Wednesday, November 26, 2008

More on Sharing

Readers may recall a blog-based discussion of sharing archaeological data. See this post on AWBG for a summary with links to most of the discussion. The originator of the thread, Charles Watkinson, offered further observations in a contribution to the CSA Newsletter. I don't mean to re-open the whole issue, but I did recently come across a quote that seemed relevant.

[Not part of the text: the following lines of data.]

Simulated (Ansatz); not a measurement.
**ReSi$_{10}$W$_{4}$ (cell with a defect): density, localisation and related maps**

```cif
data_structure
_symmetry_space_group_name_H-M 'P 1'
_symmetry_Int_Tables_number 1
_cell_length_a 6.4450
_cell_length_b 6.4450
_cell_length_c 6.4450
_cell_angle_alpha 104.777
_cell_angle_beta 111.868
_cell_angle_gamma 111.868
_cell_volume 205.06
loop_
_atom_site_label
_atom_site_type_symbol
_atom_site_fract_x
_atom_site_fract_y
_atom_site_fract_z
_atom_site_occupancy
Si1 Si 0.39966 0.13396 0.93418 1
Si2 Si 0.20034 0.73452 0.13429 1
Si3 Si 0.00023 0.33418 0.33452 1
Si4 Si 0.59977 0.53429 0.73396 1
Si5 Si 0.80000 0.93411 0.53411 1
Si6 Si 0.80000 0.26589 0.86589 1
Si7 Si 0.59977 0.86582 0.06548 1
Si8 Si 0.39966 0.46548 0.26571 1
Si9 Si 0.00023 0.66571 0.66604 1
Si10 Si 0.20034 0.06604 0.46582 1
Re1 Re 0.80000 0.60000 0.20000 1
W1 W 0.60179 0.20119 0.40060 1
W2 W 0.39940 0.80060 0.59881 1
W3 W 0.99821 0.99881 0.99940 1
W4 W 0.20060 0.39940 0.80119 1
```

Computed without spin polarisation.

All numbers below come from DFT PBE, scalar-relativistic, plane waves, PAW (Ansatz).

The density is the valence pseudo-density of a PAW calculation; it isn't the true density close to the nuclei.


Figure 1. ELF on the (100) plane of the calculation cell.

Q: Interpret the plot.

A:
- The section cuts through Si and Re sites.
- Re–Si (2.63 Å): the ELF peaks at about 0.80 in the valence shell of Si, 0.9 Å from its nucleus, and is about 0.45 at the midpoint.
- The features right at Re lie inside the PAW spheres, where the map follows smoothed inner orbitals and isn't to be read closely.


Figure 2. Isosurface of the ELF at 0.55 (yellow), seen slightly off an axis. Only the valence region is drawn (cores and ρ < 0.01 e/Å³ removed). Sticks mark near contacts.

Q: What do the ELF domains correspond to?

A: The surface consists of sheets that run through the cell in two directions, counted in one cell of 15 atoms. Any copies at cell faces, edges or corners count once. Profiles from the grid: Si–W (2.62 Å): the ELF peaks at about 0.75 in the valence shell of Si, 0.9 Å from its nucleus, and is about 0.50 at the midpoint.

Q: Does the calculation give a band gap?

The short volume, Francovich and Hodges. 2003. Villa to village: the transformation of the Roman countryside in Italy, c. 400-1000. London. [worldcat], is a good introductory text on an important early Medieval topic. When surveying the contributions of archaeology, the authors write:
...ceramic remains from for[sic] the post-classical period were needed to identify medieval sites. The opportunity arose in the spring of 1960 during the survey of the Ager Veientanus, some 17km north of Rome. Deep ploughing turned up what what on inspection proved to be the bases of a church colonnade, together with other major architectural elements and medieval pottery. Ward-Perkins soon identified the conspicuous surface remains as those of the monasterium sancti Cornelii in Capracorio, a monastery found between 1026 and 1035 on the site of a papal estate established by Pope Hadrian I in c. 776 (Christie 1991). Ward-Perkins realised that the site had almost certainly been occupied by a Roman villa as well, and with some zeal set out to explore the possibility of establishing direct continuity between a Roman villa and a domusculta - a ninth-century papal farm. Over five seasons, under the direction of Barri-Jones and then Charles Daniels, the British School at Rome uncovered this rare example of an early medieval rural settlement, permitting the pottery types of the age to be identified and used for locating other sites in survey. Unforunately, as Chris Wickham has recently written, "Santa Cornelia did not have the impact of the Castelprio or Torcello sites, or the German excavations of Invillino later in the decade, because it was not published for 30 years; by the time Neil Christie piloted it to publication in 1990, medieval archaeology had moved on." (Wickham 2001:38)

The key phrase here is "did not have the impact...because it was not published for 30 years". It is not important who you are - and I leave it to others to slot Ward-Perkins into a scholarly taxonomy - if you don't share ("publish"), then your data doesn't matter. I could certainly be more expansive and subtle but that would dilute the point.

1 comment:

Antiochian said...

I could not agree more. I have come to notice in my little niche (Ancient Antioch) that a number of theses of great importance have lain unpublished since the 1930s because there was no "market" for them in the period when they were published and the mere handful of interested parties got themselves samizdat versions from the now-long dead authors..it was not the authors' fault but now the question arises as to why institutions are not trying sufficiently to push out into the accessibility of the online world the vast corpus (whether it be theses or even lecture notes by famous scholars) in which gems of thought lie unheard as the speaker and most of the initial listeners have now gone to the great beyond.